Dhal Lentils Vegetable Curry

Updated: Apr 23, 2022





This is a lentil vegetarian curry that can be made for Lent or those Fridays that people choose to abstain from meat. It is a dish that most Indian homes will cook at least once a week. It can be eaten with rice or flat breads like prata, chapatis, puri or putu mayam.


1 teaspoon mustard seeds

half a teaspoon fenugreek seeds

1 sprig curry leaves

1 big red fresh chilli, slit lengthwise and halved

1 and 1/2 cups finely diced big onions

5 garlic cloves and 1 inch ginger, peel skin and pound to a paste together

1 inch ginger, finely minced

3 to 4 tomatoes, chopped

1 big brinjal, cut into chunks

1 big carrot, cut into chunks

3 potatoes, peel skin and halve or quarter them (Depending on size of the potatoes)

1 and 1/2 cups toovr dhal lentils, washed 3 times and soak for 20 minutes


Spice powders: 2 teaspoons turmeric powder

1 and 1/2 teaspoon cummin powder ( or use ready-made sambar )

1 teaspoon chilli powder (spice powders - 2 tablespoons)


2 to 3 teaspoons sea salt

3/4 cup tamarind juice


chopped cilantro (coriander leaves), for garnish

1 teaspoon garam masala powder


Wash the lentils. Soak for 20 minutes. Then drain the water. Put the lentils in a pot and add enough water to submerge the lentils and then a little more about an inch and a half higher than dhal lentils in the pot. Bring to a boil. Remove any forth that rises to the surface. After 10 minutes, stir in 1 teaspoon of turmeric powder and half a teaspoon of salt. Add the potatoes and carrot and and cook for 15 minutes. Then add the brinjal and tomatoes. Keep on a low simmer for 10 minutes. Watch water content and add a cup more if necessary. After the 10 minutes, turn off heat and cover the pot.

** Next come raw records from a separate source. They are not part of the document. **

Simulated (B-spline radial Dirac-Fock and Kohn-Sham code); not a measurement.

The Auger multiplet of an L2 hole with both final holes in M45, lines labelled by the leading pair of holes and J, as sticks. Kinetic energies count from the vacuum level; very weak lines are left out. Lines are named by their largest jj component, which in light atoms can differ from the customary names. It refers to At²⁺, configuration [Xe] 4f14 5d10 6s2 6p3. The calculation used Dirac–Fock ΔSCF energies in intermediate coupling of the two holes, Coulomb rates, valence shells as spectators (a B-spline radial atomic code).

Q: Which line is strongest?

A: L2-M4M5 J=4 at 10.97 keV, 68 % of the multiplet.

Heat 3 tablespoons of vegetable oil or ghee in a frying pan and add the curry leaves, fresh chillie and mustard seeds. When mustard seeds start crackling in the hot oil, add the minced ginger and fenugreek seeds. Cook for 10 seconds and then add the ginger-garlic paste and stir-fry for 30 seconds. Add the onions and 1/2 teaspoon salt and cook tossing about for 2 minutes. Stir in the spice powders (turmeric, cummin and chilli ) and stir-fry for a few seconds. Then take a cup full of lentil gravy from the pot of vegetables and pour into the frying pan. Stir to mix. Now add the ingredients from the frying pan into the pot of lentils and vegetables. Bring the heat back on and add the tamarind juice half portion at a time. Give a good stir to mix. Taste and if more salt is needed, add accordingly.


Where salt and tamarind is concerned, always add a little at a time. You can always add more at the end as when needed but you don't want it too sour or saltish because you cannot take it out.


At the last 2 minutes before taking off heat, stir in the garam masala and chopped coriander leaves.


You can serve this lentils vegetable curry over rice accompanied with a side dish of tofu sambal, papadoms and lime achar.